HISPANIC HERITAGE MONTH
Ashley Marshall | October 9, 2018
It's National Hispanic Heritage Month, and to celebrate, USTA.com is honoring players and coaches of Hispanic heritage who are making a mark on the game of tennis. Let’s take a look at
some of the players who are making their way up the professional ranks.
Ernesto Escobedo: Escobedo was born in Los Angeles in 1996 to parents Ernesto and Cristina, who are from Jerez, Mexico. He reached the second round of consecutive majors at the 2016 US Open and the 2017 Australian Open. Currently ranked No. 220 in the ATP rankings, Escobedo (pictured above) recorded wins over fellow Americans Jack Sock and Frances Tiafoe in back-to-back tournaments in Acapulco and Indian Wells earlier this year. “I feel I’m from both countries,” Escobedo told ATP World Tour at an event in Los Cabos, Mexico, last year.
“I can’t forget that my family is from Mexico, a magnificent country. I love to come here, the people are very nice. But, at the same time, I was born and raised in the United States.”
Christina McHale: McHale’s mother Margarita was born in Cuba, while her father John is Irish American. The baseliner has reached the third round of the US Open twice, in 2011 and 2013, although she lost in the opening round of all four majors this year for the first time in her 10-year professional career. McHale, who has represented the U.S. in Fed Cup and the Pan American Games, reached the semifinals of the US Open mixed doubles this summer. The 26-year-old New Jersey native is ranked No. 124 in the WTA rankings.

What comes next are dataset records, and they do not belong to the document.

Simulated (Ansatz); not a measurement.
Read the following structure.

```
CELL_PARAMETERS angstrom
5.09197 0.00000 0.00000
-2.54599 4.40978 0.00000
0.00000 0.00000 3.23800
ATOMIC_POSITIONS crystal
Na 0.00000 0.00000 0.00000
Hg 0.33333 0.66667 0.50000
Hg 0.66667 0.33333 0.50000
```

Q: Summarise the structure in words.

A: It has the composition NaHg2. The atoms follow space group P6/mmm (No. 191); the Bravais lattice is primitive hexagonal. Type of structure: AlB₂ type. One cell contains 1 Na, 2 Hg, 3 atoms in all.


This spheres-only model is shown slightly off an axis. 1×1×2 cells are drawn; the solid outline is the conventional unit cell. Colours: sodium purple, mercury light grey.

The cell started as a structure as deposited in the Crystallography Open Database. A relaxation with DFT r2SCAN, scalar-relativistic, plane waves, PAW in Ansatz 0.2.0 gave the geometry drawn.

Irina Falconi: Born in Portoviejo, Ecuador, to parents Carlos and Silvia Falconi, the 28-year-old qualified for the Australian Open in January but lost in qualies at the following three Slams. The right-hander played tennis for two years at Georgia Tech before turning pro in 2006. Currently living in West Palm Beach, Fla., Falconi won her first title in Bogota, Colombia, in 2016. She is currently No. 228 in the world.
Katerina Stewart: Stewart is the daughter of Argentine-Italian mother Marina and Romanian father Caesar. She reached the final of the girls’ doubles at Roland Garros with fellow American Caroline Dolehide in 2015, a year before she enrolled at West Point Preparatory School, the prep school of the U.S. Military Academy. Tennis runs in the family as Junior Orange Bowl champion Stewart’s mother competed on the WTA tour before she moved from Argentina to Florida, while her father has been a coach for almost three decades. The 21-year-old reached a career-high No. 158 in the world in July 2015.
Usue Maitane Arconada: Arconada was born in Buenos Aires, Argentina, to Alejandro and Cecilia Arconada in 1998. The teenager won the Wimbledon junior doubles title in 2016 with Claire Liu and has been ranked as high as No. 5 in the ITF girls’ rankings. She also reached the Wimbledon junior singles finals in 2016 and the second round of the US Open Qualifying Tournament later that summer. She reached a career-best of No. 218 in the WTA rankings last June, and she has spent all of 2018 competing on the ITF circuit, including a run to the semifinals in Osprey in May. Arconada’s younger brother Jordi is playing tennis at Texas A&M and previously played in the qualifying tournament for the French Open juniors and in the main draw of the boys’ competition at Wimbledon and the US Open.
Sabrina Santamaria: Born to Panamanian father Ivan and Philippine mother Annie in Los Angeles. Santamaria is currently ranked a career-high No. 56 in doubles. She has won three doubles titles in 2018 alone, reaching the final of four others. Coached by her father, the 25-year-old right-hander won two ITF singles titles in 2016 and 2017, the latter of which helped her climb to a year-end position of No. 433 in the singles standings.
J.C. Aragone: Part of three NCAA Men’s Division I championships at the University of Virginia between 2015-17, J.C. (short for Juan Cruz) Aragone is an Argentine-American born in Buenos Aires and raised in California. The son of Paula and Facundo Aragone, the 23-year-old turned pro in 2017 and came through qualifying as a wild card to reach the main draw of the US Open in his Grand Slam debut. Currently ranked a career-high No. 239, Aragone has won two Futures events this year and reached the quarterfinals of three ATP Challenger-level events.